As debate intensifies over the Bank of Ghana’s decision to offload 50% of the country’s gold reserves, natural resource governance expert Dr. Steve Manteaw believes the central bank made an economically wise decision.
Amid the criticisms and the intense polarised debate, Dr. Manteaw insists that selling gold when prices are high is not a mistake; it is sound economics.
According to Dr. Manteaw, the decision should be understood as a balancing act, not a loss. For him, the country cannot sell its gold and cry later due to low prices. The reserves, he argues, are sold when prices are good and stocks rebuilt when prices are low.

“I have always known that, it is economically prudent to sell off some of the country’s gold stock when prices are high, rather than when they are low,” he explained.
In his view, this is simply how countries protect themselves against sharp swings in commodity prices.
A Hedging Strategy
Dr. Manteaw explains that gold, like oil or cocoa, is a volatile commodity. Prices rise and fall, sometimes sharply. A smart country, he says, does not sit on all its stock waiting for the market to turn against it.
By selling part of the reserves when prices are high, Ghana is effectively locking in value and converting it into foreign exchange that can support the economy, which the experts explain as diversification.
“It’s simply about hedging against commodity price volatilities,” he further argued. “If you don’t find the gold in bars, you’ll find it in forex reserves. We stockpile when the price is low and sell when it’s high. It’s a balancing act,” he added.
In other words, the wealth has not disappeared; it has only changed form.

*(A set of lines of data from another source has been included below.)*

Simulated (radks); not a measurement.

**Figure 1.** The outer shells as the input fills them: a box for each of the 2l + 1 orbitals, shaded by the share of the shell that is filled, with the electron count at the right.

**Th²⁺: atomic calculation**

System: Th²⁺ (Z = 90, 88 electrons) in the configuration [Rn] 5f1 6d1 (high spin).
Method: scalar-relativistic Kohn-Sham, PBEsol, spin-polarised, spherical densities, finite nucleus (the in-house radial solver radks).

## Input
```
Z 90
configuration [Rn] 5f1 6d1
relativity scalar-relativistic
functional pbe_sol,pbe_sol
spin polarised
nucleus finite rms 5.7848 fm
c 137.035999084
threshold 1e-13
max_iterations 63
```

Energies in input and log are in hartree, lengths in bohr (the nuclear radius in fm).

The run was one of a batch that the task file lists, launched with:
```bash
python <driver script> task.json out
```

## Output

Lessons from Cocoa and a Missed Opportunity
To drive his point home, Dr. Manteaw draws a powerful historical comparison with cocoa. He argues that Ghana could have applied the same strategy decades ago if the cocoa silos built under Kwame Nkrumah in Tema had not been abandoned after his overthrow.
With proper storage, Ghana could have stockpiled cocoa when prices collapsed and released it onto the market when prices surged.
That, he says, would have protected farmers, stabilised earnings, and reduced the country’s exposure to price shocks.
The same logic, he insists, applies to gold today.
He said, “We could have done the same with our cocoa if Kwame Nkrumah’s silos in Tema had not been abandoned after his overthrow. We simply would have sold the bulk of our cocoa when the price is good and stockpiled when the price collapsed.”

A Warning Against One-Sided Narratives
Dr. Manteaw also cautions against what he describes as alarmist commentary that focuses only on the reduction in physical gold holdings while ignoring the broader balance sheet.
Looking only at the gold bars, he argues, misses the bigger picture. What matters is the total value of national reserves, whether held in gold or foreign currency. Selling high and buying low, he says, is a time-tested rule, not a reckless gamble.
“It’s, however, unfortunate that some alarmists are only looking at just one side of the balance sheet, and misleading the public,” he lamented.
The Bottomline
The policy analyst and the natural resource governance expert maintain that the Bank of Ghana’s move should be judged not by emotion, but by strategy.
Stockpile when prices are low. Sell when prices are high. Use the proceeds to stabilise the economy and rebuild reserves when conditions are favourable. It is about managing national wealth wisely in an uncertain global market.